Tuesday, 22 June 2010

Cinemaniacal: Where Have All The Tough Guys Gone?

Welcome to the show folks...

Take a look at this trailer for the upcoming Green Hornet movie.



This trailer, which actually looks pretty entertaining, has sparked Mike Fleming, one of the writers at Deadline: Hollywood to ask "What happened to the bad-ass action heroes who could really win a fistfight?"

Well, first thing, it looks like Rogen, who co-wrote the film, is banking on the improbability of him in the role as "action hero" as a source of comedy, so neither he, or the film, are supposed to be bad-ass. Yet the author does make a point.

What did happen the bad-ass action hero?

It's a long story, and involves quite a bit of history.

Back in ye-olden days, happy golden days of yore, there really wasn't such a thing as an "action" movie genre. If you craved action, and demanded satisfaction, you had to drop your nickel at the bijou for the action and adventure dished out in war movies, science fiction films, historical swashbucklers, detective and gangster movies, and westerns.

Now most of these genres didn't really require a specialist "action star." Most of Hollywood's male leads dipped their toe into those genres, but one genre provided the template for what would become the quintessential action hero.

That was the Western.

The bulk of western movies were pure action, emphasizing stunts, fights, and shoot-outs. And while the historical swashbucklers starring pirates, knights, and dashing musketeers, were popular, they weren't quite as culturally prevalent as the western, because they cost more to make. If you wanted to make an adventure movie in the 1930s, all you had to do was drive an hour outside of Hollywood, and you had a perfect location for a cheap western.

As I mentioned before, the Western provided the template of the action hero. The ordinary man, both a man's man, and a lady's man, with a strict personal code of behavior/honor, who is willing to stand and fight, alone if they have to, against what they consider evil and injustice.

Any actor of the golden age of movies leading men had to be able to carry at least one western to prove their macho bona-fides.

World War 2 marked the beginning of a
major shift. The population of real-life action heroes skyrocketed as the men came home from the front, and the movies and their attitude toward heroes were effected.

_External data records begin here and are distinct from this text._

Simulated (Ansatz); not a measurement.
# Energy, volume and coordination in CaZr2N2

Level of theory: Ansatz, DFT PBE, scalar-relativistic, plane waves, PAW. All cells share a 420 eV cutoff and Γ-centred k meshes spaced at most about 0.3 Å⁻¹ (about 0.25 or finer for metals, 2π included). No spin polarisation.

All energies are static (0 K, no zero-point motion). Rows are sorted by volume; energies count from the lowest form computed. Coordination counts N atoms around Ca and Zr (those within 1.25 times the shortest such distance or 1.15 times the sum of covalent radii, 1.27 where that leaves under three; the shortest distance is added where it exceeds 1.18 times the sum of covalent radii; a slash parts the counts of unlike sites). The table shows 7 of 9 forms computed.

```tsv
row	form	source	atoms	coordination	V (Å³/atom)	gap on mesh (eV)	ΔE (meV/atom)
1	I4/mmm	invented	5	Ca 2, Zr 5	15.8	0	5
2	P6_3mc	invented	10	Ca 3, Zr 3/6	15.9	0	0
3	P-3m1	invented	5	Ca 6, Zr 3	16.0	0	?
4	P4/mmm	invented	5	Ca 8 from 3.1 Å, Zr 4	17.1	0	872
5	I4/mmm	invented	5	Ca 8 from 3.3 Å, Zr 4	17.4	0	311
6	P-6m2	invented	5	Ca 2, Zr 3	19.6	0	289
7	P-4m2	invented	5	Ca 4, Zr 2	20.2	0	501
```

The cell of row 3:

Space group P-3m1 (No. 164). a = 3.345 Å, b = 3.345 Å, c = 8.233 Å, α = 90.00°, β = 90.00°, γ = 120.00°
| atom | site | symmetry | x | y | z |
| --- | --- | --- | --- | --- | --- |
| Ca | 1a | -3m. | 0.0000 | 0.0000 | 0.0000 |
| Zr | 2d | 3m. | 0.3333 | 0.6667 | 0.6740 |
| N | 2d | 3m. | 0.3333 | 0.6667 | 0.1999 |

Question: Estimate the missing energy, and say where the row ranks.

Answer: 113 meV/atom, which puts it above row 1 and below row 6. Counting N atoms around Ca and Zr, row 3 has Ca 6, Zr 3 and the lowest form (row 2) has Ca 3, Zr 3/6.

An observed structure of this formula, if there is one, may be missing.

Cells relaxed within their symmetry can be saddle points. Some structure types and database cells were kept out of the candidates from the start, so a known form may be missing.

Film noir, and darker more "adult"
westerns, emerged, expressing the cynicism created by the horrors of World War 2. They toyed with heroes that weren't complete paragons of purity. They could be ill tempered, drunk, and even corrupt, and some had to be dragged kicking and screaming to do the right thing. But they did end up doing the right thing in the end.

Harder edged heroes emerged from the trenches of low budget b-movies like Lee Marvin and Charles Bronson. Marvin and Bronson were actual war veterans from hardscrabble backgrounds, and the evidence of the trials they faced was etched in their faces. However, there really wasn't an action genre all of its own... not yet.

The action genre came of age and got its driver's license when a certain Englishman named James Bond hit the scene.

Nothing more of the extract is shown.